Like all good marriages, the union of the corporate climate deniers and the theologians is based on more than just one common trait, in this instance an animosity toward science. They also hate public education. ALEC, the Heartland Institute, the pro-creationist Discovery Institute and the leading members of the Cornwall Alliance have public school “reform” at the top of their list. But by “reform” they basically mean siphoning money from public schools and diverting it to private religious academies. As I discovered while researching and writing my book, The Good News Club, many leaders of these groups see secular public education – that is, public education that does not endorse any particular religious viewpoint – as the root of much evil in modern society. If they can’t get their doctrines into the schools, they would be happy to see the schools fail.
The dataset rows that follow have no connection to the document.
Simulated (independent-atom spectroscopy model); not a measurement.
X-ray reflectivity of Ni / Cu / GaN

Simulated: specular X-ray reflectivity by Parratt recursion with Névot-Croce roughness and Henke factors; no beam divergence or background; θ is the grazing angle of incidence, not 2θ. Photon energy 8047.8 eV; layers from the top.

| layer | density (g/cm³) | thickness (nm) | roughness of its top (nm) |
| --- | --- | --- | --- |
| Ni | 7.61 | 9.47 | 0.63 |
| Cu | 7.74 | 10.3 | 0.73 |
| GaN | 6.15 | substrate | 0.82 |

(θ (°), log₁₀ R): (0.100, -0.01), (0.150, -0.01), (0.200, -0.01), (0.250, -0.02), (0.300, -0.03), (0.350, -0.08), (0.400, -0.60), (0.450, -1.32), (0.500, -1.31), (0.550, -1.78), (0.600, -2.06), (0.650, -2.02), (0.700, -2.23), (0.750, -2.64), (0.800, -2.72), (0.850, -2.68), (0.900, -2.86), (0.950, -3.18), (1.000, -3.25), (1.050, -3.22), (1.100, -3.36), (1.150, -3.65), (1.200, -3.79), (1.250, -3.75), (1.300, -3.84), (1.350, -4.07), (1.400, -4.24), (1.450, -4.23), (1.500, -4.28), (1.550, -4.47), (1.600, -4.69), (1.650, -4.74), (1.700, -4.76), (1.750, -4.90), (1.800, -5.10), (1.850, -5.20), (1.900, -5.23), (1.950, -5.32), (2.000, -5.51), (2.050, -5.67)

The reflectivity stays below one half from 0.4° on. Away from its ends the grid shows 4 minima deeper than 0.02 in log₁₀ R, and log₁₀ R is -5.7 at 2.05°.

Tennessee, as it turns out, was not the first and certainly will not be the last to benefit from the approach to education promoted by ALEC and friends. Louisiana already has on its books the Louisiana Science Education Act, a title that should be taken to mean that science in Louisiana is rather different from science elsewhere on the planet. Texas adopted a similar law mandating climate science denial in K–12 education in 2009, and South Dakota did the same in 2010. This year, a half-dozen anti-science bills have been put forward in state legislatures across the nation: two each in New Hampshire and Missouri, one each in Indiana and Oklahoma. And it isn’t even summer yet. 

Money helps the legislation go 'round, of course. Still, one has to wonder about the financial calculus of the corporate sponsors that have been footing the bill. Yes, it may be true that the more ignorant the public is about climate science, the more money they stand to make. But for how long? Don’t these people have children, too?